The Daily Beast recently published an article featuring an interview with Sue Emmett, who is the president of the ExMormon Foundation and the direct descendent of Brigham Young. Sue talked about her experience as a Mormon woman with clarity, insight, and compassion. I am grateful for Sue’s courage in going public with her experience as a Mormon woman.
For years, I have been standing by the sidelines, wanting to tell my Mormon story but too afraid to speak out. I want my family to listen when I tell them who I am as a person. In all the years since my exit, no one in my family has ever asked me what I believe in and what my values are. No one has ever thought to ask why I left. I remember the Mormon mindset very well - even the slightest hint of criticism felt like religious persecution. And so I have been keeping quiet, out of love for my family.
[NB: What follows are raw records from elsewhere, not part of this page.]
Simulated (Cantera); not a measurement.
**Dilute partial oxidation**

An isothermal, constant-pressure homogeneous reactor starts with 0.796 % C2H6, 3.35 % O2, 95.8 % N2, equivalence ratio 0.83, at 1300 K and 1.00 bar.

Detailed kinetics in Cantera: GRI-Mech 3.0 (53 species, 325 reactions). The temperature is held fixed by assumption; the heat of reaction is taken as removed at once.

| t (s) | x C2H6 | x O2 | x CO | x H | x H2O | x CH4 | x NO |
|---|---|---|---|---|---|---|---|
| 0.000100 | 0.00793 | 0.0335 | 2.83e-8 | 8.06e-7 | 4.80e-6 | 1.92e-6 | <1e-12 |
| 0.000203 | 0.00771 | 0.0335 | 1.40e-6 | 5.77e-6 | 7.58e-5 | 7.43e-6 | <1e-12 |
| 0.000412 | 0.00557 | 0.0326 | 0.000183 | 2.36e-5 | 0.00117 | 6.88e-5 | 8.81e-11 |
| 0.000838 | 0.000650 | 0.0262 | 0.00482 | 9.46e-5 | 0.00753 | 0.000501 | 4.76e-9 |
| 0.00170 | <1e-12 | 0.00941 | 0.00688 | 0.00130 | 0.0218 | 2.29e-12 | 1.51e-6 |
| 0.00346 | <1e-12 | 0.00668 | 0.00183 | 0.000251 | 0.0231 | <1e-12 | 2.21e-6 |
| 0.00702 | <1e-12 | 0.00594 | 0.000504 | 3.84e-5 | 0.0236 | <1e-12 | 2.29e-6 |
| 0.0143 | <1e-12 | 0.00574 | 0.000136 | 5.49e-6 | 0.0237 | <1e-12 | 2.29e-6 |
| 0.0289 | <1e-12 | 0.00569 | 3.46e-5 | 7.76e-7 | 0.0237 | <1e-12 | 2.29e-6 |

I have reached a point where I realize my silence is doing more harm than good. Ex-Mormons keep quiet because we love the Mormons in our lives. We keep quiet because we are afraid of what will happen to us and to our families if we speak out about our experiences. We keep quiet because we do not want to face the condemnation of the people we once thought were our friends. However, silence does not fix the problem - at best, silence is a temporary solution.
In the ten years since my exit, there has been some progress within my family. My mother treats me with all of the love and affection that she treats her other children, although even my mother does not ask about my beliefs. My love for my mother strengthens and balances me, soothing a broken heart. My father has dampened his rage towards me. I feel more comfortable with my identity as a liberal agnostic woman.
But in other aspects, life has not gotten better. One of my brothers has been treating my husband and me badly. He makes snide comments about my husband’s ethnicity, cracking jokes about how all the Indians in this country either own Motel 8’s or 7-11’s. We live three hours from my brother - in the three years since we moved to Texas, we have visited my brother a dozen times, during which he pokes fun at my husband’s vegetarianism, oblivious to the irony of mocking a Hindu’s dietary restrictions when as a Mormon he abstains from coffee, tea, and alcohol. On the rare occasion he visits our home, he feels comfortable bringing meat with him, when my husband and I refrain from bringing coffee into his home. And yet I have kept quiet about my brother’s behavior; I still do not feel that I am an equal within my own family. I am still afraid of losing my family, as so many other ex-Mormons have lost theirs.
I had a difficult exit process - I first started questioning Mormonism when I was fifteen and I stopped believing when I was sixteen, when I was still living under my parents’ roof. I survived for two years by concealing my unbelief. The pain of living a double life - exacerbated by the very negative reaction I got when I confided in a Mormon girl I thought was my life-long friend - drove me to the brink of suicide. When I did leave, my decision was made harder by my mother’s heartbreak and my father’s rage.
Last year, I read the book “Heaven Up Here” by John Williams. I was astonished by his honesty in chronicling his mission experience. Although I never served a mission, I recognized much of his Mormon mentality in the young girl that I once was. After reading his book, I cried. I cried and I cried and I cried, hiding my tears from the world. I had started writing about my Mormon experience six months before, attacking the subject with an honesty that I never dreamed I could talk about publicly. And here was a man, living in the heart of Utah, married to a faithful Mormon woman, who had the strength to leave the Mormon Church and then to write about the good, the bad, and the messiness of his experience with a candor that I had never seen before. He gave me hope that I too could one day be as honest.
My family deals with my lack of belief through willful blindness. And maybe this will never change. But the burden of silence has been lifted. I still don’t know what the full price of my honesty may be. But the freedom is worth the price.